Something happened on Jan. 8, 2006.
Cincinnati was hosting the Pittsburgh Steelers, marking an epic milestone that was once believed unachievable. For the first time in 15 years, the Bengals were in the playoffs. Everything seemed so perfect. On the second play of the game, starting quarterback Carson Palmer completed a 66-yard pass to wide receiver Chris Henry, sending the Bengals from their own 12-yard line to the Steelers 22. NOTE: Re-watch the play and remember how beautiful Palmer's deep threws used to be.
As noted in the video above, Palmer's evening was finished. Kimo von Oelhoffen (suspiciously) slammed into the quarterback's knee, forcing Palmer to spend the next eight months rehabilitating torn ligaments.
"That might be the lowest moment of my career besides my incident with the Dolphins," Chad Johnson told the Cincinnati Enquirer this week. "That might be neck and neck. The piece of completing our puzzle was the quarterback situation. The reason we were in the position we were in was because of the quarterback play. To have him go down, I don't know. That hurt. That hurt bad."
In the meantime, backup quarterback Jon Kitna took over and helped Cincinnati take a 10-0 lead with 1:09 remaining in the first quarter. That's when Pittsburgh began taking control, reducing their deficit from 10 points to three. Halftime approached. Things disintegrated. It's not exactly clear what happened, but reports tend to agree that a fight took place during halftime in Cincinnati's lockerroom... and the participants were Chad Johnson and Hue Jackson, Cincinnati's wide receivers coach at the time. There were even reports of a "headlock".
Defensive tackle Shaun Smith surprisingly detailed the "fight" three years later, adding the Chad took a swing at head coach Marvin Lewis. "He swung on Marvin. . . . [Johnson] shattered the training room glass. . . . He swung on Marving [and] hit Marvin in the eye. . . . Then he tried to swing on wide receivers coach Hue Jackson, who's now in Baltimore." Jackson denied that anything happened soon after Smith's story.

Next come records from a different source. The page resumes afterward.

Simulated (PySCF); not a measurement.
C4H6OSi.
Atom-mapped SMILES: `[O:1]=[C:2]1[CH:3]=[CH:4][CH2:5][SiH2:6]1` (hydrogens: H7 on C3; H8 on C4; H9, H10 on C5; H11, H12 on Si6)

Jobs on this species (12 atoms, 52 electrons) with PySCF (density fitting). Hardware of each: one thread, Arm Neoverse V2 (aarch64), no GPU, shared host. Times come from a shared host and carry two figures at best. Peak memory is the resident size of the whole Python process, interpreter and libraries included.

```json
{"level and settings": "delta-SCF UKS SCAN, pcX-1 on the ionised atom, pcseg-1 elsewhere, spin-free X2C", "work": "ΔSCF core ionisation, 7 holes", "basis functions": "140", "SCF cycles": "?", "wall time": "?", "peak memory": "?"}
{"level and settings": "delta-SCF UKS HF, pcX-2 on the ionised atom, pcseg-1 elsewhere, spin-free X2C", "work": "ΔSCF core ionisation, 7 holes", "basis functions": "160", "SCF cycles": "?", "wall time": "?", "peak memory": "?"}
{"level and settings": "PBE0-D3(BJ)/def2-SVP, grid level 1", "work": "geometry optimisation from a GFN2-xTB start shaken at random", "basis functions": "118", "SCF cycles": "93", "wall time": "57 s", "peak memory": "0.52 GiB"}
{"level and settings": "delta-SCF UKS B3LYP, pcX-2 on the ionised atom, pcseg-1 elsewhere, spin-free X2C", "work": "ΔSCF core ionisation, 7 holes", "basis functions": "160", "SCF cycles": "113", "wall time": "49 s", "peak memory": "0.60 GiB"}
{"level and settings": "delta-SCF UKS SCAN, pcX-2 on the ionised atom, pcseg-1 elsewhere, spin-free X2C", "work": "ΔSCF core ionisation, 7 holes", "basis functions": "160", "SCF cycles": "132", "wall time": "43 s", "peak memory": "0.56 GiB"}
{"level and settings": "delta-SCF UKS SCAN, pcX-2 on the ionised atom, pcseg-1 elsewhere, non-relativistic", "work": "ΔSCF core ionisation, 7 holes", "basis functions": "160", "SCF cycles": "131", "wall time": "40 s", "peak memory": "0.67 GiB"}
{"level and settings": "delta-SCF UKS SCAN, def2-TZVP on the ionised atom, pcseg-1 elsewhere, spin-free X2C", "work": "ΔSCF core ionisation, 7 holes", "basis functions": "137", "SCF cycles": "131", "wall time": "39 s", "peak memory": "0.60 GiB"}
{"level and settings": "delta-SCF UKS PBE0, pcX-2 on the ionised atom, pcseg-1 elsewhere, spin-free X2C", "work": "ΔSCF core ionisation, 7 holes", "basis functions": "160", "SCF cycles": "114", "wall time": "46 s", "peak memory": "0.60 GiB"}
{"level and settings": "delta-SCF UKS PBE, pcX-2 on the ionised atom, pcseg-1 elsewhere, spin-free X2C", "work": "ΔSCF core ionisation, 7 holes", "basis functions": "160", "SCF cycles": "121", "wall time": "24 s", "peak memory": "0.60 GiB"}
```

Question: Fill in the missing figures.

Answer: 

"And that's what it was and I told him, `Well, then you need to tell (offensive coordinator) Coach Bratkowski that.' And he ripped the IV out of his arm, and it's like anything else, you see blood coming out of a person's arm people think the worst. And he went from there to go into the locker room to let Coach Lewis know that, 'Hey, look, I want the ball.' And that was it. And when he opened the door he stumbled out of the training room so he was flailing and people think that he was swinging on people. Chad wasn't swinging on anybody. Chad would not hit Marvin Lewis, and Chad sure would not hit me. So that is not what happened and I'm very disappointed that now, even after two years, we have to discuss this again. But that is exactly what happened."
It's a believable story; but it was also a dead one. Three years had already gone by. Why is it back in our peripheral vision nearly 10 years later? We'll there's a sense of nostalgia based out of the Cincinnati Enquirer, who are running a series of podcasts and interviews with several members of the 2005 squad. Chad Johnson and Hue Jackson appeared on the June 30 show, during which the Enquirer asked about the fight.
"A lot of people thought me and him got into a fight," said Jackson last week. "That wasn't a fight. Chad will be the first to tell you the guy pulled the IV out of his arm and blood starts sprouting out. Everyone was trying to get it closed and the emotion of where he was and it's halftime, he ripped the thing out, wanted to go win and grabbed the door. People thought commotion was going on. I was the first person to calm him down. The other person to calm him down was T.J. Us two people standing there everybody wanted to make it more than what it was. He just had a passion to win. I love passionate football players. Everybody thought he was wrong because of what was reported but it didn't happen that way."
This statement closely resembles the 2008 quotes from Jackson. An emotional Chad without his bro-man Carson Palmer, ripped out the IV, forcing blood to surface from his arm. Say what you will about these Bengals today; the '05 squad was one of the most exciting non-Super Bowl teams I've seen in franchise history. They were damn good... and damn fun.